By Gaurav Sood.
In all the recorded history one common thing amongst any successful enterprise has been the presence of Data. It can well be argued that computer only came into existence some 70 years ago, but data was always present much like air and water. Data must be at the center of every business decision we take as business owners. In 2017 Economist published a report titled “The world’s most valuable resource is no longer oil, but data”. I feel data is much more powerful than oil. First, it’s never going to cease to exist, secondly, with time we are only going to produce more data. But in its unrefined form data is not of much use, so like oil, it must be refined and turned into insights that drive business decisions to make it a profitable entity.
Some of the biggest companies globally have used data towards targeted marketing to propel an idea or spread propaganda. The widespread disruption happening today is a result of all businesses moving towards a digital era. Leading companies in Norway today have digital and data mentioned in their strategies and yearly report to shareholders (for most industries and public sector using data better is a strategic focus area).
Keeping these factors in mind, it becomes essential to work on procuring the right data, transforming it into meaningful information and eventually deciphering the information into a business-related action. The usual way is to set up a Data warehouse (DWH) which will help in data storage, integration and feeding transformed data to decision-makers. However, this is easier said than done. Setting up a DWH comes with its own set of challenges like
- Figuring out the technology to use keeping in mind the competence available and size of the DWH
- Mapping all the sources and targets.
- Gathering all the business logic in one place.
- Data quality.
- Business dependency on the DWH determining the importance to keep it as updated as possible.
- Need for considerable Time, Effort & Cost.
and possibly many more.
An interesting way to put the DWH discussion in 1 phrase is “The DWH is dead, long live the DWH”. All major global digital enterprises(FB, Google, Netflix, Tesla, etc.) have a DWH of some sort but they need to be realistic, adjust governance levels and be more agile in their ways of working. DWH is usually associated with cumbersome and endless projects, long time to market and the endless need to try and create one model for the whole enterprise which is inherently almost impossible (thus not delivering on the promises).

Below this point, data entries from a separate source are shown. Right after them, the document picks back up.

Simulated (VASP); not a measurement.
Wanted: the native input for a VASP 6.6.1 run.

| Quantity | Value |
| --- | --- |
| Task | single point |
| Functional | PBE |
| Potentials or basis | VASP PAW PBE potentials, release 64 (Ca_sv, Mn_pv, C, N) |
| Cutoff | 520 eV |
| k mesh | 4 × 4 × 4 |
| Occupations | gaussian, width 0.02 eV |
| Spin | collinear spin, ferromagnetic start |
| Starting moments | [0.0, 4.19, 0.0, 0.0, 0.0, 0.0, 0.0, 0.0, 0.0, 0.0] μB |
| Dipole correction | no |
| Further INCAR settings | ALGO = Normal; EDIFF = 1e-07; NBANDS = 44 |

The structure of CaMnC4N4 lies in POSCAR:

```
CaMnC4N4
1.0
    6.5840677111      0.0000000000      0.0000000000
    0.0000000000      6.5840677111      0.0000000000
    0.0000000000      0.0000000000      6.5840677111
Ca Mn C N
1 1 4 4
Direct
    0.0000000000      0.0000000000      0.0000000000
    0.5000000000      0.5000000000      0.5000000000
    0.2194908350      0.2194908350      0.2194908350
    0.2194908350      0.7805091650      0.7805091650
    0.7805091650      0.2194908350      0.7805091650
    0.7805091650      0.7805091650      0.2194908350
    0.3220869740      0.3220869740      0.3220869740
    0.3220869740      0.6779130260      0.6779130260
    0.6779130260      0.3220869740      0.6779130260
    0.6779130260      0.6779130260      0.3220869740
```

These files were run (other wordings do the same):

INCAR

A typical DWH lifecycle looks something like this:
Up until 2010, there were not many automation tools available in the market to accelerate the process of setting up a DWH. Businesses were heavily dependent on programmers to automate whatever part of the flow they could. Setting up a mid-sized DWH with data from 20 – 30 different sources and creating 15-20 reports could easily take anywhere between 4 – 10 months depending on the number and experience of the resources implementing it. This can be a long time for a business to start getting some return on investments.
Forrester defines Datawarehouse Automation (DWA) as “DWA is not a data warehouse appliance, nor data-warehouse-as-a-service (DWaaS) – it’s software that automatically generates a data warehouse by analyzing the data itself and applying best practices for DW design embedded in the technology. Another name for this type of technology is “metadata-generated analytics”.
The automation scenario has changed over the last decade or so with a multitude of DWA tools coming into the market. Some of the more established technology players like Microsoft, Google have launched their own DWA tools. There has been a spurt in the availability of automation tools from small startups. This has obviously led to fierce competition which is good for the end consumer as he will get the best product. DWA is just a collection of DWH best practices bundled into software to provide businesses with faster access to insights and their data.
Features of a DWA tool
- Simplified capture of the Data Warehouse Design.
- Automated Build (i.e. Generate Code and metadata)
- Automated Deployment of code to the Server
- Automated Batch execution of the ETL code on the Server.
- Automated Monitoring and Reporting of the Batch execution.
- Automated optimization of data loads (Parallel Vs Series).
- Metadata based active governance and control of your data.
- Agility in responding faster to the changing business needs.
In the past Data warehousing has taken too long and the results haven’t been too flexible. A small change or improvement could take up to weeks or months to be implemented. Amid this progression towards DWA, a lot of other options were tried like Big Data, Self Service BI etc. But a Data warehouse provides additional benefits like
- The ability to store history.
- Reduced risk of reliance on key individuals.
- Data augmentation.
Automation does not mean throwing out the concepts of Data Warehousing, in fact, it reinforces the same concepts with more focus on the execution of the Data Warehouse development.
DWA is often confused with Self-serve Data Preparation (SSDP). This is not entirely correct. SSDP is primarily meant for data scientists/data engineers working on specific use-cases. It is not meant to be used for Enterprise level DWH deployments. DWA and SSDP offer different features. Holistic/enterprise metadata control is not the same as building one simple (SSDP) pipeline in a cloud-based solution.
The main aim of these automation tools is to create solutions which make it possible for business users to access data, integrated from multiple sources and to prepare that data using drag and drop features and a simple, intuitive interface. They should be able to perform
- Data Preparation
- Test theories and hypotheses.
- Prototype test price points.
Most of the DWA tools available in the market are GUI based and you can set up a DWH with just a few clicks. Many of the existing DWA tools offer lineage functionalities as well as automated regression and quality tests, efficient loading routines, simplified deployments between environments and extensive generation of documentation.
A simple illustration of different functions covered by a DWA tool is in the image below.
With all the digital disruption happening around the globe, it is more important than ever to make sense of the abundant pools of data. Businesses need the ability to make smarter decisions at a click of a button. Traditional DWH methodologies and best practices must come together in building a data solution which can support the ever-changing business needs, hence the need for automation.